CS146 | Brown University

Transformers

This assignment will focus on the transformer architecture, as described in the Attention Is All You Need paper, to create a new language model.

Getting Started

Stencil code (PyTorch) available in the course directory at /course/cs1460/asgn/transformer. You can copy this folder into your current directory by running (s)cp -r /course/cs1460/asgn/transformer ./ (Replace the last argument with a different directory to copy the files to that directory.)

The dataset for this assignment is as follows (from Penn Treebank):

Recall that the first assignment (Parse Reranker) required creating a language model using an LSTM. This assignment aims for the same (a language model), but using a different architecture (that does not use RNNs) called a Transformer. Make sure to carefully read through the paper (linked above), before continuing with the assignment.

In addition, you should NOT use the transformer modules in the PyTorch library for this assignment. If you are unclear if a specific module is allowed or not, please ask the TAs. Moreover, you may not simply copy the transformer code from CS1470; recall that much of this code was written by the TAs and not by you.

Self Attention

In this part, you will be focusing on the Scaled Dot-Product Attention (described in Section 3.2.1 of the paper.) In general, the steps are as follows:

Convert the input into input embeddings (to result in a window_sz x embedding_sz matrix.)
Compute the query, key, and value vectors. While not explicitly described in the paper, this can be achieved by multiplying the embedding with 3 separate learned weights (e.g. to compute the query vector, multiply the embedding with a w_query matrix.)
Compute the attention function, using these three vectors, to get the weighted input. (Refer to equation 1 in Section 3.2.1 of the paper.)
Apply softmax at the end and add two feed-forward layers.

Multi-Headed Attention

In this part, you will be focusing on Multi-Headed Attention (described in Section 3.2.2 of the paper.)
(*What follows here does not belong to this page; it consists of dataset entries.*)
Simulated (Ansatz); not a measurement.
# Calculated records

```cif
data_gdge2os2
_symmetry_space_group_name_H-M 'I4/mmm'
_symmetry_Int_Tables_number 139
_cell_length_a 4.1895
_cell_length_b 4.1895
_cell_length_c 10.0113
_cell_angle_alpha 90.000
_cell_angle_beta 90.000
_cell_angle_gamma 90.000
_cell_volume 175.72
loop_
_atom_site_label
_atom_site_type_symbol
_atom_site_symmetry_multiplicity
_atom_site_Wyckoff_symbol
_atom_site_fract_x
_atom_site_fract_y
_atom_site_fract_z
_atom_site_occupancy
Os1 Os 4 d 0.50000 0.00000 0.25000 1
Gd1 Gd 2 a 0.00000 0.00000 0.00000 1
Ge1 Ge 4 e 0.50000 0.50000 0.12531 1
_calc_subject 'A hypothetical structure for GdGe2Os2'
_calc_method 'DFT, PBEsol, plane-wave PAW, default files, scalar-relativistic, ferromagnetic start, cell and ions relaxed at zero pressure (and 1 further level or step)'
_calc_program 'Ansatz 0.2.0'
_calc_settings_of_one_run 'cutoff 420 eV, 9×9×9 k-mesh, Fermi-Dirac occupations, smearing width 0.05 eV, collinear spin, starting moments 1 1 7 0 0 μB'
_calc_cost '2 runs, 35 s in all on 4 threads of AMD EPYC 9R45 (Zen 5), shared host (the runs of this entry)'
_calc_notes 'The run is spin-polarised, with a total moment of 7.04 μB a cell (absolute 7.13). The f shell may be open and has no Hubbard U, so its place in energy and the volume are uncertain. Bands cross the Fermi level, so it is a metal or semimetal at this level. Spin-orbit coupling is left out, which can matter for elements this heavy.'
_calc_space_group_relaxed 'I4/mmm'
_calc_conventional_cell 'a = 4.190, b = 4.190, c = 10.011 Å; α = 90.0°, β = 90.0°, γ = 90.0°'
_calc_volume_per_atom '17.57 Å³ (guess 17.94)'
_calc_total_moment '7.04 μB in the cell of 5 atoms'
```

Refer to Figure 2 of the paper. In particular, the changes are as follows:

Instead of having 3 learned weights to create query/key/value vectors, have 3h learned weights to create h query/key/value vectors.
After computing the attention function for each of the heads, concatenate the resulting matrices together.
Finally, compute a linear transformation to condense the dimensions back to the original dimensions.

In PyTorch, you can use the torch.nn.ModuleList to create a list of modules. If you simply put your models in a Python list and use them, they would not work as intended.

Transformer Module

In this part, you will implement the encoder as a whole. (Note that we will not be implementing the decoder, as this is not required for a language model.) The remaining pieces to implement are:

Adding residual connections to the network. This is described in section 5.4 and figure 1 of the paper. Specifically, you will want to add and normalize the sentence embeddings with the attention output, and add and normalize the attention output with the feed-forward layer output. For more details on how residual connections work, refer to this paper.
Adding positional encoding. Refer to Section 3.5 of the paper. For this assignment, you can follow the paper and implement a fixed positional encoding (sine and cosine functions), or simply use a learned encoding.

Furthermore, in your README, please answer the following questions:

What are the benefits (and possibly disadvantages) of using a transformer network as opposed to an RNN network for language modeling?
What are the purposes of each of the three vectors (query, key, value) in Scaled Dot-Product Attention? (Hint: Think why they are named that way. How are they used to produce an attention-based output? Alternatively, if you are unsure about the query/key/value naming scheme but are instead more familiar with the traditional notation for attention mechanisms, you can explain in terms of those as well.)
What is the purpose of using multiple heads for attention, instead of just one? (Hint: the paper talks about this!)
What is the purpose of positional encoding, and why would a sinusoid function work for this purpose? Are there other functions that may work for this purpose as well?

Once you have developed your model, train your model and output the perplexity of the test set.

Handin & Evaluation

Run cs146_handin transformer to submit all contents in your current directory as a handin. This directory should contain all relevant files, but for the sake of space, do not include the dataset in your handin. In addition to the Python scripts, include your README.

In your README, please note down:

A brief description talking about your rationale behind the hyperparameters used,
Your perplexity scores for the model.

As a sanity check, the model should have less than perplexity of 400 (note however that you should also be suspicious if it goes too low, such as below 50.) The model in total should last at maximum 20 minutes on the GPU.

If you were unable to get good results from the models developed, further write down in your README:

How have you verified that the data preprocessing (i.e. the input and labels) is correct (including how you masked the data)?
How have you verified that the problem does not lie in the model? (Can you argue, with references, that your model exactly follows the transformer model? What lines correspond to which part of the model?)
How have you verified that it isn't just a simple hyperparameter issue? (Have you tried experimenting with them? Do you have a report / table / chart demonstrating that you have comprehensively searched the space, yet still unable to reach the target score?)
With the above, are you confident in able to make a case that the paper is simply not replicable? If you believe that your implementation is the issue instead (but chose to submit anyway due to reasons such as running out of time), what do you believe you could have done / experimented to further improve or fix your implementation?

Going through these steps should hopefully help you identify the potential issues in your code, if any. Even if you were unable to find the issue in time, the report that you have created at this point would demonstrate that you have spent substantial effort on this project, and you will thus likely receive partial credit for the performance score.

In accordance with the course grading policy, your assignment should not have any identifiable information on it, including your Banner ID, name, or cslogin.